A Nightingale Sang In Berkeley Square: The Five Best Versions

Last Updated 25 March 2025

A Nightingale Sang In Berkeley Square: The Five Best Versions
A nightingale singing in front of a Berkeley Square sign
I'm perfectly willing to swear we tried our best with this Photoshop. Image: Maggie Jones and Bernard DUPONT via creative commons

"I may be right, I may be wrong, but I'm perfectly willing to swear..."

It's a curious song with an unlikely origin story, and yet A Nightingale Sang in Berkeley Square is surely one of — if not the — best-known songs about London.

A Time magazine cover with Arlen on it
Michael Arlen wrote the short story When a Nightingale Sang in Berkeley Square in 1923, which lyricist Eric Maschwitz 'borrowed' some years later. Image: public domain

Written shortly before the outbreak of the Second World War — and famously cooed by forces sweetheart Vera Lynn during it — the unabashedly sentimental love song brings to mind early spring nights in a half-deserted London, and perhaps the distant drone of bombers overhead. It is, however, very much an international song — penned in the French fishing village of Le Lavandou by American composer Manning Sherwin and lyricist Eric Maschwitz (himself English), who brazenly borrowed the title from a 1923 short story by the Bulgarian-born Michael Arlen, called When a Nightingale Sang in Berkeley Square.

A French coastal village
Le Lavandou was the unlikely place where A Nightingale Sang In Berkeley Square was written and first performed. Image: Qjafcc via creative commons

The song debuted at a neighbourhood bar in Le Lavandou, with Manning playing piano, Maschwitz singing in between sips of wine and a local saxophonist chipping in. The fishermen were nonplussed. Perhaps it was the sax solo, perhaps the uncanny lyrics — with angels dining at the Ritz, and the altogether unrealistic appearance of the rural bird in central London. Perhaps it just hadn't been a good day of fishing.

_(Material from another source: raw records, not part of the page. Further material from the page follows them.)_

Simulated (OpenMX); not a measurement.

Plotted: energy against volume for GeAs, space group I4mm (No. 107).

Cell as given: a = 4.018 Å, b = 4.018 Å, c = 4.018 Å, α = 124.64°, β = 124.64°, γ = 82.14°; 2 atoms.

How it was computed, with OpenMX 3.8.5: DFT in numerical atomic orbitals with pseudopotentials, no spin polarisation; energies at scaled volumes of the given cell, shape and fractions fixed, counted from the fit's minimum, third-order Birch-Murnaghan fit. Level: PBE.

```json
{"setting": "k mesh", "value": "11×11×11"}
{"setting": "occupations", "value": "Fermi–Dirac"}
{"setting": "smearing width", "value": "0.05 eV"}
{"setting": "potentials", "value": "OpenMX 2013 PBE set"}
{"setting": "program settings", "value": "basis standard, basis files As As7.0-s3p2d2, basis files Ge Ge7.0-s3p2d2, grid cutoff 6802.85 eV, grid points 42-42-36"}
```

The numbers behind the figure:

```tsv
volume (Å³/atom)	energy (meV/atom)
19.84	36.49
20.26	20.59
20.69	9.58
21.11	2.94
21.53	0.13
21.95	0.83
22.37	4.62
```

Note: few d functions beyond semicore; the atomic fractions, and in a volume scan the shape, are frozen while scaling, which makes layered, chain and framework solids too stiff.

A New Faces poster with Judy Campbell on it
Judy Campbell was the first person to sing Nightingale professionally, although she didn't record it until 2003, just a year before she passed away. Image: fair use

But Manning and Maschwitz knew they had a hit on their hands, and on 11 April 1940, Nightingale had its London debut at the New Faces revue at the Comedy Theatre (now the Harold Pinter Theatre). Judy Campbell was on vocal duties, and thanks to the song's swift popularity, became something of a star (she also later gave birth to another music luminary, Jane Birkin). Campbell didn't actually get around to recording Nightingale until 2003, by which time many hundreds of other artists already had. She died the following year.

The dizzying list of artists to wrap their vocal cords around the dainty ditty includes Frank Sinatra, Rod Stewart, Harry Connick Jr, Bing Crosby, Perry Como and Tori Amos. None of these, however, make our list of five favourite takes on the song. Is yours featured below?

Nat King Cole

The song has always been a shoo-in for crooners, but we reckon the silken timbre of Nat King Cole is top of the heap when it comes to Nightingale. The production's lushly OTT — all sweeping strings and fruity woodwind. The kind of soundscape made for sipping cocktails along to.

Blossom Dearie

Not content with penning hands-down the best ode to London when it's pissing it down, the often bouncy-voiced Blossom Dearie goes spine-tinglingly sultry with her cover of Nightingale. It's a sparse, lingering arrangement with Dearie's vocals carrying every magical word. As Miles Davis put it, "She’s the only white woman who ever had soul." Sorry, Vera.

Stan Getz

Proof that if you strip away Maschwitz's dreamily melancholic lyrics, you still have one helluva tune on your hands. There are a few versions of Getz's take on Nightingale on the market, but this vibraphone-steeped number from 1967 is particularly ethereal. It's also nice to think this is a tacit nod to the first, wrongly-spurned, saxophonist, who performed Nightingale at that bar in Le Lavandou.

John Le Mesurier

John Le Mesurier's already lovable Dad's Army character Sergeant Wilson gains an extra layer of pathos in this startlingly lugubrious take on Nightingale, which features as part of a live recording of a 1975 Dad's Army stage show. The actor half sings, half monologues his way through — at times sounding as if he'll crumble into tears. It's wistful enough to put you off your fish and chips. We're not alone in adoring this version; bookseller extraordinaire Tim Waterstone chose it as one of his eight tracks on Desert Island Discs.

Mark Corrigan

Croydon's biggest loser/most Honourable Man might not have the sultry tones of Nat King Cole, but by god, this soppy a cappella effort from Mark Corrigan — with which he eschews a boathouse orgy in favour of wooing Lovely Sophie — is as delightful as it is teeth-grindingly rotten. Get Super Hans to whip up a drum and bass B-side remix, and I think we're in business.